Most of what happened at Camp David that weekend was chronicled by William Safire, Nixon’s speechwriter, in his memoir, Before the Fall: An Inside View of the Pre-Watergate White House, originally published in 1975. Safire was present during the deliberations in preparation for his drafting of the president’s televised address that Sunday. That narrative was given fresh currency by Jeffrey Garten in an excellent book published in 2021, Three Days at Camp David. Safire’s book provides a detailed account of the debate that took place on the legal basis for the president’s new tariff. Nixon adamantly refused to invoke TWEA. He rejected a proposal to do so on Friday, August 13, Safire wrote. Nixon didn’t like the connotation of the words, “trading with the enemy,” as applied to Japan. According to Safire, Nixon said, “No. That smacks wrong from the point of view of international leadership…. My long-range goal is not to erect a 10 per cent barrier around the U.S.—that would be retrogressive—but to set a procedure that lets us go up and down with room for negotiation. If we could move on the authority,” the President continued, “and at the same time close the gold window, we then provide the basis of negotiation.” Connally advised the president: “We ought to ‘suspend’ rather than repeal tax [trade] agreements, and we should say it is on a temporary basis, but we shouldn’t make a specific limit like six months.”

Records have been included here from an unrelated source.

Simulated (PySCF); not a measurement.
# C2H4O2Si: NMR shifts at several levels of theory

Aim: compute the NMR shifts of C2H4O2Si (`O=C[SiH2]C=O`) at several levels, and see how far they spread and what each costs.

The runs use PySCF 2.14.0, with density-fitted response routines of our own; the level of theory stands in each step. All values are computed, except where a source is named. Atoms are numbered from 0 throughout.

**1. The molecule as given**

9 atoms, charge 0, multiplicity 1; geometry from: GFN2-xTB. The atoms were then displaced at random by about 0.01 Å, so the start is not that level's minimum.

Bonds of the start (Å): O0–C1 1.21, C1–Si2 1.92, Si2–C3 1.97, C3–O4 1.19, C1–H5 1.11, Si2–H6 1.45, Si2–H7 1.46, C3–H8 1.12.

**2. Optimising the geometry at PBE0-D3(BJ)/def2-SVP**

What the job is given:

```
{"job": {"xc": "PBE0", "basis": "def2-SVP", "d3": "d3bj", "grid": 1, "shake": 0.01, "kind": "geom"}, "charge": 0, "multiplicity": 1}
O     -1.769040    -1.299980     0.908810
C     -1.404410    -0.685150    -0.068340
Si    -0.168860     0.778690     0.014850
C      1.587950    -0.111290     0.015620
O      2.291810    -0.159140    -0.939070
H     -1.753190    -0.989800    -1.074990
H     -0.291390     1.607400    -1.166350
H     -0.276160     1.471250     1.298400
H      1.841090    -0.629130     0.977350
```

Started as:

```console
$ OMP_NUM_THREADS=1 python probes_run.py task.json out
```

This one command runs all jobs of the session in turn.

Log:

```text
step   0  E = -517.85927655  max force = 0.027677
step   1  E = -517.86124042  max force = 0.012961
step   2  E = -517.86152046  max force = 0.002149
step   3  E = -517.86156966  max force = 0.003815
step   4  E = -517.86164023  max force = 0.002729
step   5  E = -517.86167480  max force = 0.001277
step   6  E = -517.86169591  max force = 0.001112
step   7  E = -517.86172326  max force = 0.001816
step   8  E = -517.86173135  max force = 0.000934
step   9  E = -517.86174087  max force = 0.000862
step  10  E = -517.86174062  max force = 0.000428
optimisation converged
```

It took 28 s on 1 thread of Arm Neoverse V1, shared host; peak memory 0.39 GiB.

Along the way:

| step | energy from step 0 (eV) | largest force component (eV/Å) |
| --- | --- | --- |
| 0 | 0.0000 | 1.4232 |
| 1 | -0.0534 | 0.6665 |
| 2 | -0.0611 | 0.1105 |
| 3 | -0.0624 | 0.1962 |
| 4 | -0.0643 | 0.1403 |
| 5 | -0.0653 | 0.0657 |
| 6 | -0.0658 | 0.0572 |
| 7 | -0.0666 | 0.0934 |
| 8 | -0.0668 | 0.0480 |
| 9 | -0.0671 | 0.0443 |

Peterson gave Nixon an alternative—using authority under international trade agreements. Under the General Agreement on Tariffs and Trade (GATT), the predecessor to the World Trade Organization, “all the United States had to do was declare a balance-of-payments emergency as a justification for impeding imports on a temporary basis. In that event, by agreement among the parties to GATT, other countries could not retaliate. Nixon thought that was a much better way to go, and [Federal Reserve chair Arthur] Burns agreed,” Garten wrote.

On Saturday, August 14, the president’s advisors tried again to get Nixon to use the wartime emergency authority. Nixon again refused. Garten states, “The import tax again took up a lot of time. Once, more, the president expressed his distaste for using the Trading with the Enemy act as the authority to raise import taxes….” He wasn’t even happy with justifying tariffs using the declaration of a balance of payments emergency, as would be permitted under GATT. The president brought the discussion to a conclusion, Safire writes. “… the President made some notes and summarized: ‘Let’s consider the decisions. The important thing we have already decided, and on the GATT basis. The border tax is not too damned aggressive, just aggressive enough….’ and enumerated the rest of his August 15 package.” Nixon could not have been clearer. Trade agreements authority, not the Trading with the Enemy Act, was to be used. Safire, not a trade lawyer, reflected the president’s determination on this point.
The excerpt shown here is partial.